Customizable Media Lists: Your Archive Should Look Like You

The best customizable media lists let you define your own categories, ratings, and structure. Most apps force a one-size-fits-all system. Here’s what to look for when your archive needs to match how you actually think.

It started with a film list in your notes app.

You added ten titles, then a few books someone recommended, then three restaurants you wanted to try. Within weeks, everything lived in the same flat document. Films next to novels next to ramen spots. No covers, no ratings, no way to browse. A wall of text that should reveal your taste but instead hides it.
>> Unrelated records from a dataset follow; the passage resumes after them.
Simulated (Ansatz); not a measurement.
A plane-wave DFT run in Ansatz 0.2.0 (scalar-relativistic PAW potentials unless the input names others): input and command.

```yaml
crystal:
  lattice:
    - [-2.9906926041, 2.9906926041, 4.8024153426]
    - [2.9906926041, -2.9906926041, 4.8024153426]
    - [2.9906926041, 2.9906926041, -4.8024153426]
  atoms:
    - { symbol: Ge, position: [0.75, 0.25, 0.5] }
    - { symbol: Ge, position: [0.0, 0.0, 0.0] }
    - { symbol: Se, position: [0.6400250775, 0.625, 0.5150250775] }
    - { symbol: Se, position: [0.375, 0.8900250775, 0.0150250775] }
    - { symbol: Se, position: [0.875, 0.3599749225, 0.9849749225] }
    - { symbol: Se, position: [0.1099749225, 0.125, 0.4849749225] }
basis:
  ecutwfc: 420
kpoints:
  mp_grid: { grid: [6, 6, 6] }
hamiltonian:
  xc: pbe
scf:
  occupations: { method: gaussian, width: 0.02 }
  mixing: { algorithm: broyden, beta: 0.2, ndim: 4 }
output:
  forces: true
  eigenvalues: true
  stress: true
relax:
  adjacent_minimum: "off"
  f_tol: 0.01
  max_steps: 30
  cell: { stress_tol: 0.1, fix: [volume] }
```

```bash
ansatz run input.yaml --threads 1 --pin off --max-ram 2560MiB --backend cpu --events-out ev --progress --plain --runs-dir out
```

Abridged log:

This is the quiet failure of customizable media lists that aren’t actually customizable. The tool promises flexibility. What it delivers is sameness.

Most Tracking Apps Treat Everything the Same

Open the average media tracker and you’ll notice something odd. A film and a podcast get the same fields. A restaurant and a book share the same template. The interface looks clean, the onboarding feels smooth, and then you start building lists that matter to you.

That’s when the cracks appear.

You want a five-point scale for movies but a simple thumbs-up for recipes. You want to sort your reading list by date finished but your watchlist by mood. You want cover art on your vinyl list and map pins on your travel list. The app says no. Or worse, it says nothing. It just quietly forces everything into the same mold.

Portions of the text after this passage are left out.